Senate Hopes To Override Hobby Lobby: ‘Your Health Care Decisions Are Not Your Boss’s Business’


Democratic lawmakers in the Senate are preparing to introduce a piece of legislation to override the Supreme Court’s recent ruling on Hobby Lobby. The bill will require for-profit employers to cover the full range of FDA-approved birth control methods for their workers, as stipulated under the Affordable Care Act. The Huffington Post reports that it may be introduced as early as Tuesday evening.

Last week, the Supreme Court determined that some for-profit companies may refuse coverage for certain types of contraception based on their religious beliefs. The two companies that brought the court challenge, Hobby Lobby and Conestoga Wood, object to emergency contraception and intrauterine devices (IUDs) based on the incorrect assertion that they’re abortifacients. Other companies have filed lawsuits against the government seeking to drop coverage for every form of birth control.

Spearheaded by Sens. Patty Murray (D-WA) and Mark Udall (D-CO), the forthcoming legislation will prevent these businesses from dropping coverage by clarifying that no federal law permits for-profit companies to refuse to follow Obamacare’s contraception mandate. That will override the Supreme Court’s ruling that these businesses can invoke the Religious Freedom Restoration Act (RFRA) to get an exemption from this provision of the health law.

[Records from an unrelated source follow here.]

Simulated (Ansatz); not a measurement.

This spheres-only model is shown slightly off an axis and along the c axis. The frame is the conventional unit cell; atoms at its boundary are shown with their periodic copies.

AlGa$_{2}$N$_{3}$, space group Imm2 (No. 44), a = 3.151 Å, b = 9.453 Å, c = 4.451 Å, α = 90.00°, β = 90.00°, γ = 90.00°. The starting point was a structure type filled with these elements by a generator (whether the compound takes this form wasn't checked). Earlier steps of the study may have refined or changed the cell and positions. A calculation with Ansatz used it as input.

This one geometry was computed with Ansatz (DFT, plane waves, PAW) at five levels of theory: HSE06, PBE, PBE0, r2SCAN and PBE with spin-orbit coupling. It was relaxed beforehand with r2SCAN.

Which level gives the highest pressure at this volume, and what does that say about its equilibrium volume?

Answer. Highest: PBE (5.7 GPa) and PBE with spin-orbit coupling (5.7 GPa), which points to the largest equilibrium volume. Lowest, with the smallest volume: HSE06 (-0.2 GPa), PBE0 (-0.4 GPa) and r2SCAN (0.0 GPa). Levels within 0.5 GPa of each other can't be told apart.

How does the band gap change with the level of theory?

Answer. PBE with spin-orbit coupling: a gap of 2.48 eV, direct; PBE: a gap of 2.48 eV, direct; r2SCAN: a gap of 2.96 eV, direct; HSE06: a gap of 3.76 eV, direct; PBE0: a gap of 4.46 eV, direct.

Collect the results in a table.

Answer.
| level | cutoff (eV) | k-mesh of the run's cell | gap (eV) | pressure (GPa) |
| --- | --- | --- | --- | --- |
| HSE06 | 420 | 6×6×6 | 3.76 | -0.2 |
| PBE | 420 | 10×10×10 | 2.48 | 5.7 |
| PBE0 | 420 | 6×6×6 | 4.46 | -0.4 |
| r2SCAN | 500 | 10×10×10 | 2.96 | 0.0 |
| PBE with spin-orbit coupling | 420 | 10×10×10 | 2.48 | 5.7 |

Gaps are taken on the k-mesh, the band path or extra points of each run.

“Your health care decisions are not your boss’s business,” Murray told the New York Times on Tuesday. “Since the Supreme Court decided it will not protect women’s access to health care, I will.”

Murray and Udall’s legislation will not amend or repeal RFRA, but rather make it clear that RFRA itself does not override for-profit companies’ obligation to comply with the Affordable Care Act. However, it’s possible that other lawmakers may eventually attempt to introduce a separate bill to make more changes to the religious liberty law itself. The Center for American Progress has released proposed amendment language to accomplish that, suggesting adding a section that stipulates the RFRA “does not authorize exemptions that discriminate against, impose costs on, or otherwise harm others, including those who may belong to other religions and/or adhere to other beliefs.”

The Obama administration has indicated that it supports legislative fixes to the recent Hobby Lobby decision. It’s also possible that the White House will find a governmental workaround that maintains women’s access to coverage by having insurers and third-party administrators foot the bill for contraception.

The proposed birth control legislation is being fast-tracked, so it won’t need to go through committee and could come to the Senate floor as early as next week. Although the measure has little chance of passing the GOP-controlled House, its supporters are hoping to force lawmakers to go on the record about whether they support preserving workers’ access to the full range of birth control options.